Cha Jongrye: Mysterious Topographies, at Pontone Gallery

Cha Jongrye used to make an occasional appearance at Albermarle Gallery, and now she’s at Pontone, in a joint exhibition with Mari Kim.

Cha Jongrye: Mysterious Topographies

Pontone Gallery | 43 Cadogan Gardens | London SW3 2TB | pontonegallery.art
12 July – 4 August 2019
Monday – Saturday 10-6pm | Sunday by appointment

Cha Jongrye: Expose Exposed 160502 (2016)
Cha Jongrye: Expose Exposed 160502 (2016). White Birch Plywood, 60 x 150 x 20 cm

Korean artist Cha Jongrye studied sculpture at Ehwa Women’s University, graduating with a BA and MA in 1996. She has accumulated an extensive curriculum vitae of solo and group exhibitions in Korea and the US. Pontone Gallery is delighted to present her first solo exhibition in the UK. This sequence of new works is an impressive introduction to her obsession with her chosen medium — wood — its materiality, sculptural potential and spiritual significance.

Cha Jongrye is entirely focussed on the craft of cutting, carving and shaping. These particular pieces are all generated by assembling multiple, laminated contours to produce an undulating, folded surface of rhythmic complexity. Painstakingly delineated and fabricated, they are like three-dimensional maps, expressive of some mysterious topography: like a magician’s cloth draped over a hidden form. The structures evoke landscape, suggesting mountain ranges and river valleys, but they could equally be interpreted as representing the features of a microscopic world. The artist seems to be proposing an idea of universality, an underlying principle of common forms.

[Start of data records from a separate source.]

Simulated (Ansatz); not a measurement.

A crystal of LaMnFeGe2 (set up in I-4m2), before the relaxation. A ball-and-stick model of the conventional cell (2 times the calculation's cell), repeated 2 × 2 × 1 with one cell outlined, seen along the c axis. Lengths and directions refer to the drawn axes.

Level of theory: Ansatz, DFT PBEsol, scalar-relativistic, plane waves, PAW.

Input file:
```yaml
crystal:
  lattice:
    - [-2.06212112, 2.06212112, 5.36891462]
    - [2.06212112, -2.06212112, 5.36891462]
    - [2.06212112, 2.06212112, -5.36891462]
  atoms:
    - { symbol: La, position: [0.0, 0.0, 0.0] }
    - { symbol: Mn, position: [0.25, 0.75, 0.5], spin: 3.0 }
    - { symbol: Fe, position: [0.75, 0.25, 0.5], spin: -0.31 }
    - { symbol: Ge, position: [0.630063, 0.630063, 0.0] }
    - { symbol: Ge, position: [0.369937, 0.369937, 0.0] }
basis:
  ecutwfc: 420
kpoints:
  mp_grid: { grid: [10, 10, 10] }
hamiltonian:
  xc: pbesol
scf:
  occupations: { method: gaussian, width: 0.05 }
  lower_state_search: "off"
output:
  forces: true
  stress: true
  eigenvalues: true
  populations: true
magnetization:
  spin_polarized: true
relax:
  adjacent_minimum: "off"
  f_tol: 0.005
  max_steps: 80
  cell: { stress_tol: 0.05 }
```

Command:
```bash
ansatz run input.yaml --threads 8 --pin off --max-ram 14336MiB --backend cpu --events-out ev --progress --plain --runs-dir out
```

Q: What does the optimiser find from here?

The natural world looms large in Cha’s work. The artist specifically situates herself within the context of environmentalism. The use of wood as a sustainable and sympathetic product emphasises her connection. She stresses an aesthetic bond to, and continuity with, the craft technique of traditional makers. The sculptures require many concentrated hours of careful toil to be resolved, they are not quickly manufactured pieces, time and energy spent is integral to their character.

We experience the work as both an exercise in fastidiously crafted beauty and a musing on landscape and nature. Patterns of erosion, flow and sinuous form are caught and expertly translated into the sculptor’s receptive, but demanding raw material. The hard-won results are witness to Cha’s profound commitment to her vocation.